It is you who light my lamp;
the Lord, my God, lights up my darkness.
Not too long ago, the Hawkins household was enjoying one of those nights when our otherwise precious little girl simply would not go to sleep. "Back in bed, Ella!" was the parental mantra of the evening. After about the third round of this not-so-endearing little game, I opened the door to her darkened bedroom. It took my eyes a minute to adjust to the low light. Not in her bed, I carefully scanned the room, only to find her sitting huddled against the opposite wall. She had a picture book open in her lap, its pages cocked outward so that the diminutive nightlight in the nearby outlet would illuminate her reading. At the risk of melodrama, it had the feel of some poignant scene from a prison movie—the inmate grasping at all available light, reading for hope's sake.
After all, one has to go where the light is.
This month your teaching elder is headed back to Austin, Texas, to our Presbyterian seminary there, for the third of seven courses in my Doctor of Ministry program. Every time the plane leaves the runway, headed southwest for one more course, I reflect again on what a privilege it is to be able to study more deeply the Christian tradition in general and the Scriptures in particular. Advanced study is a privilege most Christians in the world never enjoy, not mention most pastors. As such, I am mindful of what a great gift this program is for me in this season of my pastoral ministry, and my frequent prayer is that the Lord will help me to be a good steward of this time in prayer and study.
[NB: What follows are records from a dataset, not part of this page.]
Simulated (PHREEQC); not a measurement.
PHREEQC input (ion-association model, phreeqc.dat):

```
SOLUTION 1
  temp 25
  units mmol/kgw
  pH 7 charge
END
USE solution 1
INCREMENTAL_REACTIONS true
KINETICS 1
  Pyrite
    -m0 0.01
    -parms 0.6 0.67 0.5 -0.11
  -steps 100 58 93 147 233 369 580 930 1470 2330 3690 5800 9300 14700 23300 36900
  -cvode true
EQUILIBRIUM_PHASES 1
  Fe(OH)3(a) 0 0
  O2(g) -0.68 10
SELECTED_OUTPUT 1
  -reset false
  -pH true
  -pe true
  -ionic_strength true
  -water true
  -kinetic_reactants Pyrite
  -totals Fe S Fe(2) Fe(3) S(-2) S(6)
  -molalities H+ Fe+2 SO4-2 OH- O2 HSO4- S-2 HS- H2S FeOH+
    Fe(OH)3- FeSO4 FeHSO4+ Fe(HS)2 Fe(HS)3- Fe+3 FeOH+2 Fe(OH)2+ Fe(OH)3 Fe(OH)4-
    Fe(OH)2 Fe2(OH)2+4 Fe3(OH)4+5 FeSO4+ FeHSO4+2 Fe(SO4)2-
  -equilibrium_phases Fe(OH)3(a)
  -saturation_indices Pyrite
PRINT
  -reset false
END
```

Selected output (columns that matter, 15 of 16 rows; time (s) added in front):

All that being said, I am also aware that a doctoral program is hardly necessary for God's illuminating word to become a light to our paths. Advanced degrees and continued education certainly serve to elucidate a few dark places in our working knowledge of the Christian landscape, but the kind of wisdom and understanding the Bible most prizes is by and large a study born of life lived in Christ and grace received therein (cf. Proverbs 1:7). "Light my lamp, O Lord," should be our prayer every time we crack open our Bibles, sit down to hear another sermon, or reciprocate a conversation of any depth with people who matter in our lives. "Light up the dark places in my life with the brightness of Christ."
There is no doubt that often we can find in the Bible specific answers to some specific questions. Someone called me at home several months ago, wanted to know where in the Bible it says "don't tattoo your body." I said to my friend on the line: "I bet you're not just wanting to know because you are curious. Let me guess: Your grandchild wants to get a tattoo?" Bingo.
(And we found it: Leviticus 19:28. Jot that one down, just in case one of your offspring comes home and announces she wants to get so-and-so inked on her arm. And simply back up one verse if she's also thinking about shaving her head!)
You get the point: sometimes the Bible comes through for us in that way.
And yet my own experience of the Bible and praying for illumination is teaching me that, often enough, illumination is less about specific answers to specific questions and more about learning how to walk in the Jesus way. Answers to many of our sacred questions abound in Scripture, to be sure. But perhaps more than simple tit-for-tat answers, what we are most often praying for is direction—light for the Jesus-path and the will to walk it. Micah 6:8 comes to mind, wherein the prophet reminds us that God's "will" for our lives is often not so much a fatalistic, unbendable plan to decode as it is a certain way of living with God and with neighbor:
He has told you, O mortal, what is good; and what does the Lord require of you but to do justice, and to love kindness, and to walk humbly with your God?
Occasionally someone confides in me that they are struggling to find God's will for their life. What I find they often mean is, specifically, what I am to do for a living, where I am to live, who I am to marry, etc. These are sacred questions, to be sure, and always worthy of prayer and pondering. But with passages like Micah 6:8 (and Mark 12:29-31) burning in my ear, I'm prone to say: "Do justice, love mercy, walk humbly with God. Love the Lord and love your neighbor. Whatever else you need to do in order to get that done, go for it. God's will for your life may indeed include certain specifics, but it may just as easily be about how you walk where you walk in this life." The Lord is never so concerned with the former as to neglect the latter. Christian faith is as much about the way we make this Christ-journey as it is about checking off certain divine-waypoints off our itinerary. And the Scriptures illuminate that way of walking in almost every passage. So sings the psalmist (119):
Your word is a lamp to my feet and a light to my path.
A little girl in the darkness huddled near a nightlight, carefully turning each page of her book by its illumination: not a bad image for the church, I think. I would say that the best resolution you can make in this new year now upon us is to resolve to make prayerful conversation with the scriptures a regular part of your walking through any given week. There is plenty of darkness in this world—and often enough, within us—to encroach upon our lives and threaten to cause us to stumble. That much is certain. But thanks be to God for his everlasting Word—Christ Jesus and the scriptures that bear witness to him. The word of God pushes back the darkness and makes God's way known to us all.
As such, we huddle closely, lean in to its light, and carefully turn the pages of our lives.
Grace and peace to you, beloved, in this new year.